There is nothing subtle about God Bless America, and its satire of American culture. If anything Goldthwait hammers home his point too hard and too often over the course of the movie. But that doesn’t mean it isn’t pretty much spot on. The first 10 minutes of the film are particularly brilliant as Goldthwait shows Frank channel surfing through a series of reality and talk shows, which are slightly exaggerated, but not by very much. God Bless America clearly takes place in an exaggerated and unrealistic world. After all, early on in the film Frank and Roxy are seen on camera, and yet there is no police who are ever really looking for them – they are allowed to crisscross the country unencumbered. But this is because Goldthwait is not making a typical “killing spree” movie, but a satire on American culture. He doesn’t have time for police.

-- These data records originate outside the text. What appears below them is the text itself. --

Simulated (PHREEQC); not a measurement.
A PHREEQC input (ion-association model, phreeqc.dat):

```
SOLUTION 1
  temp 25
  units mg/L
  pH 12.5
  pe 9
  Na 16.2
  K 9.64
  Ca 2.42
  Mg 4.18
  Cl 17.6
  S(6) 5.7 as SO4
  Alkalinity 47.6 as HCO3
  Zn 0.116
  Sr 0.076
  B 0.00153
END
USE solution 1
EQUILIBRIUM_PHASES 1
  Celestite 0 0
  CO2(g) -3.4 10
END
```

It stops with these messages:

The movie benefits greatly from its two lead performances. Joel Murray is the personification of an everyman – overweight and normal in every way – you wouldn’t notice him sitting on the bus next to him. But he has that anger in those early scenes that simmers under the surface that will not stay buried for all that long. He goes on numerous rants throughout the movie, and while in other hands, this could easily come across as pretentious, it seems genuine coming from Murray it seems genuine. As for Tara Lynne Barr, she is Murray`s equal as an angry, bored young girl, tired of her generation looking like idiots all the time.

God Bless America is perhaps the satire that American culture deserves at this moment. You probably won`t agree with all of Goldthwait`s beefs during the course of the movie – I don’t – but you cannot deny that some of what he says makes sense. It`s rare to see a movie with this much anger and rage, this much passion behind it. It is a blunt instrument of a movie – but an effective one.